There are a number of reasons one might commit suicide but surely a chief one is a crisis of meaning.
Here is the funny thing about the meaning of words. Look up the definition of a word and what do you find? Other words. The meaning of one word is expressed through other words. It would be a really bad dictionary if you looked up the meaning of, say, car and it said, "A car is a car. That's just what it is."
We find meaning outside ourselves, in other lives, in broader goals and tasks, in some arc of history. Religion was perhaps the first way that people made sense of the human experience.
Religion also made the world bigger. Robert Wright in his Evolution of God argues that as kin began to trade outside of their group their god(s) had to become bigger than the tribe. How do you make an enemy a trading partner or even a fellow citizen? You expand your beliefs to make those former strangers friends. You love your enemy. Money, contracts, employment and trade are all well and good but outside of the context of trust they're ineffectual. The prelude to a global economy is a God of all humanity or at least people who see all of humanity as deserving of trust.

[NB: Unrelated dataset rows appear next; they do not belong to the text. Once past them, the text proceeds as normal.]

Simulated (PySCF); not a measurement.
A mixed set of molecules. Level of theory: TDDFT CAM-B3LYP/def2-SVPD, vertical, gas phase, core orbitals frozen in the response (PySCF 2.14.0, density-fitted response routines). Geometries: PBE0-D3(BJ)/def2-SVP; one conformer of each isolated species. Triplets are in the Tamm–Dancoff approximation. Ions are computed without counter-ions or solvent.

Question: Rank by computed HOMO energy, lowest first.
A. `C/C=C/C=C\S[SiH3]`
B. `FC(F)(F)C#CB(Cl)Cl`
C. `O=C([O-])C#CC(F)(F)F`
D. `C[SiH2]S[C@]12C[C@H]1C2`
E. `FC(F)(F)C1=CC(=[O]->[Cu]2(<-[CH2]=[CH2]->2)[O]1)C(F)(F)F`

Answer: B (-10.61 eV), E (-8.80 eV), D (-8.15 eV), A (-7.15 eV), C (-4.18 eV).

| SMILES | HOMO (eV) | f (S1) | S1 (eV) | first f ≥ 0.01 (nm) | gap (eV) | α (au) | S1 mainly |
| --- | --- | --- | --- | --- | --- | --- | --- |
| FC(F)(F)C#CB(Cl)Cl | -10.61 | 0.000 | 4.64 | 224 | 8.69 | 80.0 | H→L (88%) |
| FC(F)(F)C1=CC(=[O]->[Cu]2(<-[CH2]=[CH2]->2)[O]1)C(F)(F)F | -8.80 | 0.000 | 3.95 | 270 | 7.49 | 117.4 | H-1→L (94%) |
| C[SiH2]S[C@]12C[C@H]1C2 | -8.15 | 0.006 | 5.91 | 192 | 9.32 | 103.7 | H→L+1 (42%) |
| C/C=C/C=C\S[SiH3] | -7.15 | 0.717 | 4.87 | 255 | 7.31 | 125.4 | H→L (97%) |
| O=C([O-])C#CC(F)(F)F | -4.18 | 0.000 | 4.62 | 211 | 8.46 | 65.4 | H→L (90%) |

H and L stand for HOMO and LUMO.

Speaking of trade, money is just made up. The fact that a 20 dollar bill is worth 20 dollars is not a fact inherent in a piece of paper that size and shape. It's only worth 20 dollars because we all agree that is worth 20 dollars. Money is completely made up and it is completely real.
Social invention - agreeing to the rules of a school or bank, agreeing that we will shake hands when we greet or kiss one another on the cheek or bow - is both made up and completely real. Religion falls into that same category. It is just made up that we should love our neighbor or forgive a brother. Such things are made up but their consequences are very real. Living with shame is so very different than living with forgiveness. Living life selfishly is so very different than living life selflessly. (And in truth it is hard to imagine a life that doesn't always have some element of shame and forgiveness, selfish perspective and empathy, but a life can be made very different simply by moving more in one direction than another.)
I agree with my agnostic friends that religion is just made up. I also agree with my religious friends that religion is quite real. Caught up in determinism and what that suggested about us simply being the products of past causes and present conditions, William James struggled with depression and suicidal thoughts. What if nothing he did or believed really made a difference, he wondered. One day he declared, "My first act of free will shall be to believe in free will." From that point on his life was largely different; he was mostly productive and happy. (James wrote the first psychology textbook and was one of the founders of the philosophy of pragmatism, among other things.) Did William James actually have free will or did he just make that up? Yes and yes, it seems to me.
Going back to Huston Smith, at the end of the day we have to speak in some one language in order to make meaning and to understand others, to understand and to be understood. Religions are deeply flawed and they are just made up but they certainly can provide meaning. Life is more than the logistics of work and sleep, food and recreation, or a winning score in a bank account. Realizing that if you had grown up in Indonesia you would likely be Muslim or that if you grew up in Nepal you'd likely be Buddhist or that if you grew up in Iowa you'd likely be Christian and realizing that this is arbitrary doesn't mean that it is meaningless anymore than it is meaningless to realize that if you grew up in China you'd grow up speaking Chinese. Meaning is fragile when we try to make sense of our own lives via a reductionist method that looks at us in isolation. Meaning can be robust when it sweeps out to include others, family, friends, and strangers, and the story of a life as part of some larger arc of history, part of a bigger set of forces that include our own words and actions. Meaning is never self-referential; it comes from the relationship of one word to other words or of one life to other lives. Religion surely isn't the only way to create meaning but it is a way that works for billions. And while you can just make up a language rather than rely on the ones around you, a language that isn't shared isn't much of a language. Religion has its flaws but one big advantage is that it is "spoken" by quite a few people around you. You can say something novel in a very old language. And maybe that's the challenge of a any religion: go beyond rote memorization of what others said to a statement that comes out of a common tradition into your own unique life and time, something that Huston Smith seemed to have done quite beautifully.